ANZAC Day 2021 – project update
It’s definitely time for an update! We thought ANZAC Day was a good time to show you the end result of what our volunteers did, and acknowledge their hard work and care they put into this special task. Have a look here to find out about the beginning of the project, and other similar projects that in some cases are still under way.
War diaries are a popular subject for research. The project ran from July 2016 to January 2019 and was focused on successfully digitising most of the WW1 soldiers’ diaries, and a portion of WW1 soldiers letters held in the Hocken Archives collection. 72 diaries and other documents were digitised (around 7000 to 8000 pages). Surrogate paper copies have been printed and bound and these are catalogued on Hākena and available for use in the Reading room at Hocken. Having high quality preservation copies available for readers substantially reduces handling damage to the originals, many of which are fragile because of age and repeated handling in the past.

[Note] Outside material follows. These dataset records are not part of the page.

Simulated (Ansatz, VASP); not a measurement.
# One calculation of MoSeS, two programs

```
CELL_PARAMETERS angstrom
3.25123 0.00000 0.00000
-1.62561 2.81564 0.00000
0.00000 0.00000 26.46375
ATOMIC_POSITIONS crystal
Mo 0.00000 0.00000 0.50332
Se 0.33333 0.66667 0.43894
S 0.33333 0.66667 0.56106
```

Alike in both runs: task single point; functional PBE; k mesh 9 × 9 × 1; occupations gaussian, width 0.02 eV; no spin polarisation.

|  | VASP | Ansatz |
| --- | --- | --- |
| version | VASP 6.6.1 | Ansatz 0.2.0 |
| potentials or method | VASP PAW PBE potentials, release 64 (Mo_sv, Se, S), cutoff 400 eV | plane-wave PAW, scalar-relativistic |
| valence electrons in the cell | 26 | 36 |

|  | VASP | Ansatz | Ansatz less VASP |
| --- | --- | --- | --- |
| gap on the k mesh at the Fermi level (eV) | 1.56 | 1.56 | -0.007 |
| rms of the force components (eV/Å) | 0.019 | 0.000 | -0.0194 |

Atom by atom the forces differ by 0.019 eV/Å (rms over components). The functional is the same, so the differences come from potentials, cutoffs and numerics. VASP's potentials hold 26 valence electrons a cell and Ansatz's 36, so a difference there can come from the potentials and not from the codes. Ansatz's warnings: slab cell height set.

The key role played by a group of volunteers from the Friends of the Hocken Collections was the work to create transcripts in MS Word of some diaries and documents. A total of 16 were completed and donated to the Hocken by the volunteers. These volunteers were: Rosemary Clarkson, Liz Crook, Kathryn Davey, Trish Fleming, Ross Grimmett, Nigel Harwood, Denise Hesson, Rosemary Hudson, Lorraine Isaacs, Dave and Lynne Keen, Phillippa Keaney, Allison McKenzie, Barry Mackenzie, Claire Stevens and Sara Barham. You can read more about their work in an Otago Daily Times article, “Hocken friends create a wartime legacy” (23 April 2017).
Completed transcriptions, held at the Hocken
|TR-082||Transcript of Jeffery, Minnie : War diaries volume 1, pp.1-156||1915-1916||PC-0310|
|TR-083||Transcript of Jeffery, Minnie : War diaries volume 2, pp.157-225||1916-1917||PC-0311|
|TR-084||Transcript of Weir, Daniel : Letters from World War I (Misc-MS-2148)||1916-1918||PC-0853|
|TR-085||Transcript of Jeffrey, J. G., Lieutenant : Transcripts of letters from Lieutenant J.G. Jeffrey (MS-1243/010)||1915||none available|
|TR-086||Transcript of Paulin, Thomas Gerald : Diary (AG-777/01)||1917||PC-0714|
|TR-087||Transcript of Cargill, Arthur W. : Diary (Misc-MS-0636/001)||1914-1915||PC-0862|
|TR-088||Transcript of Cargill, Arthur W. : Diary (Misc-MS-0636/002)||1915||PC-0863|
|TR-089||Transcript of Jackson, James Gardner : Diary (AG-577/001)||1914||PC-0236|
|TR-090||Transcript of Jackson, James Gardner : Diary (AG-577/002)||1915||PC-0237|
|TR-091||Transcript of Paulin, Thomas Gerald : Diary (AG-777/02)||1917-1918||PC-0715|
|TR-092||Transcript of Cloughley, George : War diary of George Cloughley (MS-4395/001)||1914-1916||PC-876|
|TR-093||Transcript of Falconer, Alexander Smith : War diary (MS-0804/001)||1914-1915||PC-0880|
|TR-094||Transcript of Allen, John Hugh : World War I diary (MS-0139/B)||1915||PC-0318, PC-0319|
|TR-095||Transcript of Falconer, Alexander Smith : War diary (MS-0804/002)||1915||PC-0881|
|TR-096||Transcript of Lawless, James Henry : Diary (MS-1640/001)||1915-1920||PC-0859|
|TR-097||Transcript of Roberts, Edward Fletcher : Diary (August-November 1915) (MS-0485/019)||1915||PC-0893|
The project was initiated in 2016
The Friends’ World War One transcription project is under way. The project is focusing on the transcription of World War One diaries, as well as other archival materials of that era. We’ve got around a dozen volunteer transcribers so far. Some are already members of Friends of the Hocken Collections, and others are joining up.
At the first transcribers’ meeting, Anna Blackman, the Hocken Collections Curator of Archives & Manuscripts, had selected a range of candidates for transcription – diaries, letters and other materials. 3 examples of documents and writers are: “Donald Baxter, conscientious objector, Waiheria Reformatory”, “Beaumont, letter on wood, Gallipoli, France” and “Roberts, Edward Fletcher”.
Anna also provided to the group an excellent guidance document about transcribing. It includes, for example, how best to decipher handwriting and ways to ensure that the transcription duplicates, as accurately as possible, the text on a page.
Transcribing can be done (within reason!) wherever there is access to a PC, laptop or tablet. Sometimes, of course, there could be an advantage in working at the Hocken itself, with experienced interpreters of century- ago handwriting available.
Our aim is to have completed and digitised transcriptions to share via the media in a year or so from now. For example, at the time of the Passchendaele Centenary in October 2017.